Of the 3,700-plus planets astronomers have discovered outside our solar system, about 53 have been deemed potentially habitable—they’re made of solid rock and reside in a part of their host star’s orbit that is not too hot nor too cold to allow liquid water to exist. This is encouraging news in our search for extraterrestrial life: The more planets we find and identify in the near-infinite expanse of space, and the more we’re able to determine which of them could be amenable to life of some kind, the more likely we’re able to find at least one of them that is home to alien life—hopefully of similar intelligence to human beings. But if a super-Earth is home to aliens of some kind, we might not ever get a chance to meet them.
Of those 53 planets and counting, about 30 are known as “super-Earths”—bigger than your run-of-the-mill pale blue dot, but still small enough to perhaps sustain life of some kind. Super-Earths generally refer to any rocky planet that’s up to 10 times more massive than Earth. A lot of scientists think they might actually be better targets to study for aliens than smaller planets, since they are more likely to possess a robust atmosphere capable of keeping life warm and cozy and safe from cosmic rays.
But a super-Earth don’t necessarily mean super easy contact with such a civilization; they might act more like a gravitational prison for intelligent life that evolves on such a planet.
In a new paper, Michael Hippke, a researcher who’s worked with the Sonneberg Observatory in Germany, points out that in order to escape the gravitational force of a super-Earth that’s, say, 10 times the mass of our own Earth, a rocket might need something like 440,000 tons of mass, most of it in fuel requirements. It would need to be 70 percent wider and 10 times bigger itself. For context, that’s about the mass of the Great Pyramid of Giza in Egypt. It’s an incredibly hefty order—perhaps prohibitively so.
“Originally, the paper was an April Fool’s joke paper,” Hippke tells Observer. “After several colleagues noted that the result is important, I decided to follow-up with a regular paper.”
Rocket science is as complex as well, rocket science. It takes a lot of power for something to overcome the gravity of a planet or moon and make its way into space. This “exponentially terrible influence,” as Hippke calls it, inspired him to start thinking about what spaceflight engineers would have to construct if Earth was more massive. “And, of course, there are many such more massive planets out there, called super-Earths.”

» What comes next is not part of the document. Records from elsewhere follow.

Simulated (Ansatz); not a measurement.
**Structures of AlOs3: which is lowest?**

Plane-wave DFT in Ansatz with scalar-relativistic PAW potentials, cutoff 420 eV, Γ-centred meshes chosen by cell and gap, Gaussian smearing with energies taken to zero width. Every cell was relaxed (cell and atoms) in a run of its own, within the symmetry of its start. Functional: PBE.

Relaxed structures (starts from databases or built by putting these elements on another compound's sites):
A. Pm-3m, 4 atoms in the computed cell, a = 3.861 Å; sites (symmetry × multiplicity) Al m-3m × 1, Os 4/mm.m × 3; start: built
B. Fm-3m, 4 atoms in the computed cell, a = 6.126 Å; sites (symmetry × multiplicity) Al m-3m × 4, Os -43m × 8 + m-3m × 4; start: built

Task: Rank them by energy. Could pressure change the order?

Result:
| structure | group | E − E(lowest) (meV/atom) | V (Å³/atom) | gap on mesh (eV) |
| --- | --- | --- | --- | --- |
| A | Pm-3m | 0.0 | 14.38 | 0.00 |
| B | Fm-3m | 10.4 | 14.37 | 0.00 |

Hippke was unable to find previous literature that attempted to answer that question, so he took it on himself to outline the problem and find hypothetical solutions. He then determined that the “super-Earthlings” might be better off bypassing chemical rocket propulsion entirely, and instead build a space elevator, which is exactly what it sounds like. An elevator moving up hundreds of miles into the sky could be an easy way to negate the fuel requirements of lifting a rocket into space, which is why humans are also considering such concepts. Hopefully aliens on a super-Earth have a better choice in elevator music than our species does.
Of course, as Hippke points out, building something like this would require materials with sufficient tensile strength, and that’s far from guaranteed. Carbon nanotubes could be an option. But even so, a space elevator, which is barely possible for a planet like Earth, would be even more difficult to build and operate on another planet.
Hippke also notes another species could try to launch things into space using microwaves or lasers. Of course, this is also far from feasible. The farthest we’ve ever pushed something into the air using microwaves is just 70 meters. And lasers are an entirely different story too—while they might work in pushing something into space, they might also basically incinerate the whole spacecraft (a big point of concern for projects that are seeking to use lasers to launch probes into space). All of this ignores the massive energy requirements needed to operate such tools.
The most feasible option for super-Earth aliens to get off their planet might be nuclear propulsion—setting off an atomic bomb in order to generate enough force for a spacecraft to hurtle out into space. For those leaving the super-Earth, that’s probably an acceptable plan (assuming they aren’t consumed by the explosion). But for everyone else still on the planet, that’s probably unacceptable.
So we might have to accept that an alien species, even if they’re super-geniuses, might be planet locked on a super-Earth. If they exist, these “arrested” civilizations aren’t going anywhere.
But that doesn’t mean we would never be able to find them or make contact with them. If an arrested civilization was looking to broadcast their existence, they wouldn’t launch probes into space, but they’d probably shoot laser or radio signals into space, in hopes someone else has their eyes and ears peering out. SETI scientists already do this, so it might simply be a matter of focusing our instruments on super-Earths more intensely if we have reason to be believe E.T. is really trying to phone us.